Nearly four months into the conflict between Manipur’s Meitei and Kuki-Zomi communities, the state’s other major ethnic group – the Nagas – is increasingly seeking to make its voice heard, most sharply against Kuki claims and demands.
Since the start of the conflict on May 3, the state’s Naga community has largely stayed quiet, emphasising its neutrality. However, in the last few days, major Naga bodies have issued statements challenging the Kuki-Zomi position in the conflict.
Last month, the NSCN (I-M) – the largest Naga insurgent group, operating in both Manipur and Nagaland – issued its first statement after the start of the violence. Its women’s wing strongly condemned the sexual assault against three Kuki-Zomi women, which was captured on video.
The July-August edition of the NSCN (I-M)’s ‘news bulletin’ Nagalim Voice carried a piece titled ‘The Myth of Zalengam (Kukiland) in Naga Ancestral Land’, saying: “While the Nagas have expressed solidarity with the Kuki-Zo community on the issue of ‘crime against humanity’, they should tread very carefully and never overdo and avoid pandering in the name of ‘Zalengam’. Under the given situation, demanding for ‘separate administration’ or ‘Kuki state’ is a hugely emotive issue that may unleash new political dynamics if wisdom and good judgment (are) not exercised with foresight. Thus, political risk assessment is critically important for the Kuki-Zo community as the Nagas wouldn’t allow war-mongering intrusion / provocation into their ancestral domain.”
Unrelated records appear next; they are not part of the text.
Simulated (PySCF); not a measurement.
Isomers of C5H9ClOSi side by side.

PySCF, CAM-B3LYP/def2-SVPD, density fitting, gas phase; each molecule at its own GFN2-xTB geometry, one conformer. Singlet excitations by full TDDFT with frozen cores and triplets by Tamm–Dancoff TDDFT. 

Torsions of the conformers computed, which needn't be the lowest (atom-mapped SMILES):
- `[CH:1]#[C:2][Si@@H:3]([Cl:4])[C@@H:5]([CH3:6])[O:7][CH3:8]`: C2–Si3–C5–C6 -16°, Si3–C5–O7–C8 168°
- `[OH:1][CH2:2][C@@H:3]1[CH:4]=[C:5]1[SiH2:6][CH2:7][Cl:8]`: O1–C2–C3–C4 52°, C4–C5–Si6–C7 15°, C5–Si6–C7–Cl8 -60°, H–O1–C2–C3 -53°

The piece in Nagalim Voice warned that the demand for a separate administration for Kuki-Zomi territories in Manipur faces “the risk of coming into collision course with the Nagas”, referring to the contesting territorial claims of the two ethnic groups.
Zalengam is the name of a proposed Kuki nation of Kuki-inhabited territories across India, Myanmar and Bangladesh.
On Monday, the United Naga Council – a powerful Naga tribal body of Manipur – issued a statement accusing the Kuki-Zomi community of “distortion of Naga history” in the bid to push for its demands. In particular, it objected to the districts of Chandel and Tengnoupal – the latter was carved out of Chandel in 2017 – being included among Kuki-Zomi territories by the 10 Kuki-Zomi MLAs in the Manipur Assembly, in a recent memorandum to the Prime Minister.
Chandel has a predominantly Naga population, and in 2017, when new districts were carved out, the UNC had protested saying that Naga villages had been “appropriated” and merged with non-Naga areas in an attempt to divide the Naga people.
These are not new divides between the two ethnic groups. The Nagas and Kukis have historically been rivals in Manipur, over competing claims on territory, and the tensions had resulted in the deadly clashes of 1993. While the Nagas have proclaimed a neutral stance in the ongoing conflict, their stand over the Nagas and the Meities being “the two indigenous communities of Manipur” aligns with that of the Meiteis.
“We have to tell the world that we are very much alive. Everything is politics and we can’t let them (the Kukis) encroach on our land,” a Naga leader told The Indian Express, adding that the Nagas “are prepared to face any eventuality”.
The UNC statement also raised allegations of “illegal immigration”, another claim made by the Meitei side.
“In all the districts, there has been increasing expansion of villages and creation of new villages rampantly and at a rapid pace. Columns of illegal camps are being built at an alarming rate near the town of Moreh and its surrounding areas to facilitate the settlement of those intruding Kukis from Myanmar. If the flow of illegal migrants is not stopped by the Government of India and the Government of Manipur, the day will not be long when the indigenous population will be reduced to a minority,” the UNC stated.
The Naga side has become vocal on the conflict just as the violence has reached Manipur’s so far-untouched Naga-dominated territory. On August 18, three Kuki men were killed in a village in Tangkhul Naga-dominated Kamjong district, by suspected Meitei militants. In a reaction to this, the NSCN (I-M) stated that “under no circumstances the Nagas want the Meitei-Kuki-Zo violence spilled into the Naga areas”.
Now there are murmurs within the Kuki-Zomi community of “a Naga hand” assisting the Meiteis. These have grown louder since a video emerged last week of a “private” in the Naga Army – the military wing of the NSCN (I-M) – “confessing” to carrying out a sale worth “10-15 lakh” of weapons such as AK-47 and SLR to a Meitei insurgent group.
While admitting that the man in the video was associated with the Naga Army, the NSCN (I-M) denied allegations that it was proof of the militant group supplying weapons to Meitei ultras. The NSCN (I-M) claimed that the private had, in fact, been tortured into making the claims by security forces, and said he had been captured and kept at an Army Camp in Imphal.
The NSCN (I-M) slammed the security forces of trying to “drag” it into a “communal pool of violence”. The Army has not responded to these statements.